Step 1: get recipe or package for traditionally made pudding at the store. The kind that requires you to cook it on the stove.
Step 2: make it per directions and note during the final stages how the pudding behaves.

Your stove is the earth’s core
The pudding that is rising up and bubbling is the mantle.
The surface of the pudding is the earth’s crust. Cool enough to mostly maintain its shape. Practically solid but still being affected by neighboring material, including what’s below it. Heat rises and heated rock is no different. The heat itself causes it to expand and become less dense than cooler rock.

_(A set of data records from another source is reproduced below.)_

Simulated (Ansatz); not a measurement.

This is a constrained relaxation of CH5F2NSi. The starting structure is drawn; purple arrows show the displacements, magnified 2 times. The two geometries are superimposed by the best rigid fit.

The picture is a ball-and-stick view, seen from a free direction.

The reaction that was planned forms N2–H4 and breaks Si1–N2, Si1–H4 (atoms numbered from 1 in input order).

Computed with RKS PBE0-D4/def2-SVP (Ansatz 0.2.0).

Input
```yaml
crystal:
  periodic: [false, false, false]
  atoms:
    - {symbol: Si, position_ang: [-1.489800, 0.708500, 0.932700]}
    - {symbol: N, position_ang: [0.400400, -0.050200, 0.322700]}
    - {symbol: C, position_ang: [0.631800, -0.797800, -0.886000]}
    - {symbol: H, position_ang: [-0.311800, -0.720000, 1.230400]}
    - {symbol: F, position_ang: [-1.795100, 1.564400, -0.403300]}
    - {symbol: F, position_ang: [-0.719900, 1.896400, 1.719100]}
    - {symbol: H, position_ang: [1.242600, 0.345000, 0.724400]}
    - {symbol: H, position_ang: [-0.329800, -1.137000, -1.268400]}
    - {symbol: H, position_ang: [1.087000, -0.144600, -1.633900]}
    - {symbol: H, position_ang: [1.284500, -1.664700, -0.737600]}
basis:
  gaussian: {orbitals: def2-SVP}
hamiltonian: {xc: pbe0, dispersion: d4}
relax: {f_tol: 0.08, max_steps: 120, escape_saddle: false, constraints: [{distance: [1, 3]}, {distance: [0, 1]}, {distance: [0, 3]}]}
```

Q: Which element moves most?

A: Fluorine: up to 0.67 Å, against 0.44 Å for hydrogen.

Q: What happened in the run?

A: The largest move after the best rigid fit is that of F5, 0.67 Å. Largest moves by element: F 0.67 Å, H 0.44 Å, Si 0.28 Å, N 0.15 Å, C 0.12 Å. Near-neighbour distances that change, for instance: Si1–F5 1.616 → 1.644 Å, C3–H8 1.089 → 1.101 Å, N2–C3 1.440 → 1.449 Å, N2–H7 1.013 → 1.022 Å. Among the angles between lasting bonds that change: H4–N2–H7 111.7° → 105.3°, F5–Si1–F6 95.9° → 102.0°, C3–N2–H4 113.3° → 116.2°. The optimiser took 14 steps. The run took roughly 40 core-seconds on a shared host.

Convection is the result: a circle of heating and cooling of the material. At the surface, farthest from heat source, the rock starts to become more dense again and sink, but is pushed off to the side first. The push is what is forcing the solid surface rock apart at the “seams.” Making it all the way to the top means that the material can join the existing solid crust meanwhile where the force of the flow is less, possibly in a cooler area, some crust is being pushed against other crust and one side slides underneath the other, sinking, and starting the cycle over.
Seams are where volcanoes form. The collision of crust where it’s cooler is where you get earthquakes and mountain ranges as one continent is sliding over the top of the other.
Over time, the surface shape changes as the seams push continents apart or force the other sides of the plates together.